The Washington Wizards beat the New York Knicks 101-100 in London on Thursday afternoon. Here are five observations from the game...
1. The Wizards' trip to London, England as global ambassadors for the NBA was close to being remembered for a disaster of a game. They came out sluggish and trailed by as many as 19 points to a Knicks team they had won 17 of 19 against entering the day.
But the Wizards once again showed resilience, as they have so often lately despite missing key players due to injury. They locked down on defense to allow only 11 points in the fourth quarter and that helped them overcome a 12-point hole entering the final frame, their largest deficit after three quarters in a win since the 2016-17 season.
Late-game defense proved the difference, but it was a key play in the final seconds that sealed the victory. Down one, Thomas Bryant drew a goaltending on Allonzo Trier with 0.4 seconds left to put the Wizards ahead for good.
The play nearly failed as Bradley Beal slipped around halfcourt. But he got the ball to Bryant, who was cutting through the lane and Trier made a mistake trying to save the game.
The Wizards, of course, will not complain. They now head back to the States having won six of their last nine.
2. Beal ended up with 26 points, nine rebounds, four assists and two steals, but this was another game where he started slow and heated up late. He began the game 1-for-7 and shot just 10-for-29 (34.5%) overall.
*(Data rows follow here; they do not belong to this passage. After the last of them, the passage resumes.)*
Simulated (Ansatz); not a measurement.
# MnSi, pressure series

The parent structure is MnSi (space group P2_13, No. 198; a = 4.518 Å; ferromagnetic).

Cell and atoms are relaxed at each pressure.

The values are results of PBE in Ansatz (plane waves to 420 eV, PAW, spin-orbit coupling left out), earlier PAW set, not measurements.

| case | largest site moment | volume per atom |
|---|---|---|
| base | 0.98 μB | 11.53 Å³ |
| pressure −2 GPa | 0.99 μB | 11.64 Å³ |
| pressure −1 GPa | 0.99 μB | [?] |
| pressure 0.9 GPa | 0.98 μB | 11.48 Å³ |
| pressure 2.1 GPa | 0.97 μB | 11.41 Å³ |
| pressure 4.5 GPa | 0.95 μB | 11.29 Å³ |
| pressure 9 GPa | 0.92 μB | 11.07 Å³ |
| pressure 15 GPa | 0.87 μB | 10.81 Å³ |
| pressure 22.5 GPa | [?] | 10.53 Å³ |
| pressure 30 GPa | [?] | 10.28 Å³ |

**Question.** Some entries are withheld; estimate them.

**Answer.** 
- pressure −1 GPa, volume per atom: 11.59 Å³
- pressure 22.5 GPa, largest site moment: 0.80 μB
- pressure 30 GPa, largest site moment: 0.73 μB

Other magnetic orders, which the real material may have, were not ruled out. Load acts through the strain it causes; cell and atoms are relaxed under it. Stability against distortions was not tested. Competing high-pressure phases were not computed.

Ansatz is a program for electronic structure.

Beal continues to show an ability to adjust midgame to counter defenses. And much like Sunday's loss against the Raptors, he began by missing outside shots, switched to attacking the rim and then everything else fell into place.
3. Three-point defense has been an issue for the Wizards all season, even after the acquisition of Trevor Ariza, and it was once again a problem in this one. The Knicks, who entered the game ranked 22nd among 30 teams in three-point percentage (34.4), got hot early from long range.
The Knicks made nine threes in the first half, nearly what they average for full games this season (10.2), and on 18 attempts. They finished 12-for-29, good for 41.4 percent. No one killed them more than Luke Kornet, who went 4-for-6.
The Wizards may have underestimated the Knicks' ability to shoot, as some of their early looks were uncontested. By the time the Wizards woke up and made closing out a priority, several Knicks players had found a rhythm and kept knocking them down despite good defense.
The Wizards, though, did hold New York to 3-for-11 from three in the second half.
4. It took until midway through the third quarter, but Troy Brown Jr. again got some run. That is now two straight games where head coach Scott Brooks has turned to Brown for a spark when he needed it.
Brown once again was impressive. He made some nice passes, including a no-look dime to Sam Dekker for an easy slam. He even had his first career poster-dunk:
Much of the criticism from fans and others who didn't like the Wizards taking Brown at 15th overall centered around his perceived lack of athleticism and low ceiling on offense. But he can get up high enough to make plays like that.
5. This game was always going to have extra importance for the players from Europe like Tomas Satoransky and Ian Mahinmi, who each had a host of friends and family in attendance. Satoransky, in particular, rose to the occasion.
The Wizards guard had one of his most efficient games of the season. He had 14 points in 30 minutes on 6-for-8 from the field. He dished five assists and added two steals and a block.
The Knicks had major trouble staying in front of Satoransky, who drove into the lane with ease. He made a series of plays in the lane including a putback slam and a nice up-and-under move around Kevin Knox. It was a post move you don't often see from guards, the type of three-step combination Ben Simmons has made a living off of.
Satoransky has a lot of potential in posting up smaller guards. He's 6-foot-7 and has nice touch around the rim. That move may have been a glimpse of more to come as Satoransky continues to develop his offensive game.
Satoransky, though, didn't play much down the stretch. As the Wizards gained momentum, especially on defense, Brooks went away from Satoransky to roll with what was working.